Within a month Andrade went through the form of appointing Crespo Commander-in-Chief of the Army, in order that he might clinch his dictatorship. For a while Crespo contented himself with enjoying his new title and directing operations from the capital, but the Hernandez revolution finally assumed such proportions that he took the field in person to stamp it out. The two armies met in the mountains near Victoria on June 12, 1898. Hernandez was led into a trap, given a drubbing, and captured. After the battle Crespo walked across the field and was leaning over a wounded man when he was shot from behind and instantly killed. It was claimed that the shot was fired from the bush by one of the escaped rebels, and it was so reported, but no one who was at all on the inside accepted this explanation. The bullet that killed Crespo was of a peculiar pattern and exactly fitted the pistol of one of his own officers, who was not a Venezuelano. I doubt if there was another weapon exactly like it in the whole country. The responsibility for the murder, for such it undoubtedly was, could easily have been fixed, but the cowardly Andrade refused to order a real investigation and, of course, there was no prosecution. Crespo’s body was packed in a barrel of rum and brought to Caracas for burial.
The capture of “El Mocho” checked the spirit of revolt, but not for long. Andrade had nothing to commend him but his honesty, which quality was so little understood in Venezuela that it counted for nothing, and he became more and more unpopular. He was surrounded by plotters, even within his official family, and only their inability to agree on his successor prevented his speedy overthrow. Some few months after Crespo’s death, Castro, who had made himself Governor of the State of Los Andes, visited Caracas and called on Andrade with the demand that he be appointed to an important position in the new administration as the price of peace. Andrade, to his credit be it said, not only refused to appoint him to any office but flouted him, and Castro left the Yellow House in a rage. He sought the councils of Andrade’s enemies and, after many conferences, it was arranged that there should be a general insurrection early in the following Summer. The question of filling the presidency was left open, with the understanding that it should go to the leader who developed the greatest strength during the campaign.

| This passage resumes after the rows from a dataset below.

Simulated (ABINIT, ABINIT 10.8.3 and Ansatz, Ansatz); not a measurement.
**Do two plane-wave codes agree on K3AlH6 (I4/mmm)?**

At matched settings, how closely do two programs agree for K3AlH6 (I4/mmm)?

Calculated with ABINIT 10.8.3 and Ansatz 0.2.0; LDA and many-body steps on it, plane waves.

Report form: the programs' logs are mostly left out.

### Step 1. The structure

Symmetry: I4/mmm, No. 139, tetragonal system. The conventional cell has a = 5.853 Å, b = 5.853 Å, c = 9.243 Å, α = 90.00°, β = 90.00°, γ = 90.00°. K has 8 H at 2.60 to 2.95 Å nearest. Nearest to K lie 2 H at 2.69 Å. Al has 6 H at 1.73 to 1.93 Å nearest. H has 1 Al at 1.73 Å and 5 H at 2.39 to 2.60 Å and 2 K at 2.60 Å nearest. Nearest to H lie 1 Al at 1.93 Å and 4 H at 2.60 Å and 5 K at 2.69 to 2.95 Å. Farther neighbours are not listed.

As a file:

Castro went back to his mountain home, to discover that his cattle had been seized and a warrant issued for his arrest, at the instance of Andrade’s friends, for cattle stealing. He resorted to his old trick of dodging across the border, but a similar warrant was secured from the Colombian Government, which had no more love for the Indian upstart than had the one at Caracas. In fact, Castro at one time seriously had considered starting a revolt in Colombia in the hope of gaining the presidency. With officers of both countries searching for him he went into hiding and remained under cover until May 23, 1899, when he invaded Venezuela with a force of sixty peinilleros, so called from the fact that they were armed with the peinilla, a sword shaped like a scimitar. They were of the lowest type of Indian, but brave and hard fighters. His old cattle-rustling neighbors hailed him with joy, for until then they never had dreamed that any man from the mountains could become a really important factor in Venezuelan affairs, and more than a thousand of them flocked to his standard.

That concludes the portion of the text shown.